It seems that every day another industry is asking the government for money.
First, it was the banks. Not all banks—let’s be sure to remember that there are hundreds of banks across the country that have not acted irresponsibly and continue to do right by their customers. You all know which ones I’m talking about. They are largely responsible for the mess our economy is in. Our government was glad to set up a program with around $900 billion in it and the banks were supposed to use that money to keep the credit markets open. They haven’t done that. In fact, it’s hard to get a straight answer on exactly what has been going on with all that money.

Next, it was the car companies. GM, the largest selling automobile manufacturer in the world, can’t manage to stay afloat. How can that be? Polls show that the American people are overwhelmingly against giving money to the automakers. Lots of smart people say the best way for them to get out of their current situation is to file Chapter 7 bankruptcy, which would allow them to reorganize their debts, as well as renegotiate some pretty onerous union contracts. The Congress (barely) did the people’s business and refused to pass the bailout, but President Bush decided he knows better and gave them the money anyway.

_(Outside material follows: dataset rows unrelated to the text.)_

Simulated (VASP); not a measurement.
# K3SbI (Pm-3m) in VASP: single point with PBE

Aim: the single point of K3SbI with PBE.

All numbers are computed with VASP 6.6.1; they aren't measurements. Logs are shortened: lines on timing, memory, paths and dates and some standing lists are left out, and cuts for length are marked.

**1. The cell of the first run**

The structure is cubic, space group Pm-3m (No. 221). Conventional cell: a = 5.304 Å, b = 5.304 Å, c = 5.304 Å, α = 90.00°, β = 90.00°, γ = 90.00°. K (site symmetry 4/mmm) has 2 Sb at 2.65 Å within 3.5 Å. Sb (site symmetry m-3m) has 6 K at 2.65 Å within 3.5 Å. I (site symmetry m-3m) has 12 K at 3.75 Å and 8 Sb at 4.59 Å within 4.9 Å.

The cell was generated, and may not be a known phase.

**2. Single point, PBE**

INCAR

I heard on the news yesterday that there are groups in the housing industry who are petitioning the government for some bailout money. Heck, why not? As long as we’re going to dump capitalism, you better get in line before the money dries up.

So, I recommend we all write to our congressional representatives and demand a bailout for you. Surely this economy has meant a downturn in your income. You deserve a bailout.

Not just you, either. Trade show attendance is down. I think the government needs to start cutting checks to all of the big trade shows. After all, it’s not their fault that you all can’t afford to go this year.

How about those of us who publish B-to-B magazines. This economy isn’t a walk in the park for us, either. As long as I’m asking the government for a bailout for you, couldn’t you put in a good word for me?

And, what about all of the people you do business with? Shouldn’t your local equipment dealer be getting a little government bailout?

How about the local truck dealership? You didn’t buy that new truck this year, so his kids aren’t going to camp this summer. Wait a minute, we already gave money to the auto industry. Will any of that money be given to the folks at the dealership? No, probably not. Let’s get them some!

With fewer customers, you’re burning less fuel. Shouldn’t your local gas station be getting some government assistance?

What about Starbucks? If you’re cutting back on lattes, I think we need to be mindful of how that affects the local coffee barista. Give them some dough.

Do you see where this ends?

I’ve talked with hundreds of you over the course of the last year. Most of you are feeling a little pinch (or a big pinch), but you’re doing what you must to get by. The smarter ones are using this economy as an opportunity, grabbing market share while some of your competitors are running scared. That’s the way a free, capitalistic market is supposed to work.

We are standing on a very slippery slope right now. Let’s hope Congress and the new administration listens to the will of the people and stops this bailout nonsense. As was proven back in the 1930s and ‘40s, the government can’t give out enough money to stimulate the economy back to health. None of Roosevelt’s programs did a thing to change the economy (it’s true, look it up). Getting us into World War II did that. Want some more examples? How about the Soviet Union. How about Cuba? Heck, even China got the message and is prospering because of their turning away from socialism and government control and turning towards capitalism and entrepreneurship.

We don’t need a bailout in this industry or in any other. Hard work is what will get our economy humming again. It’s the only thing that works every time.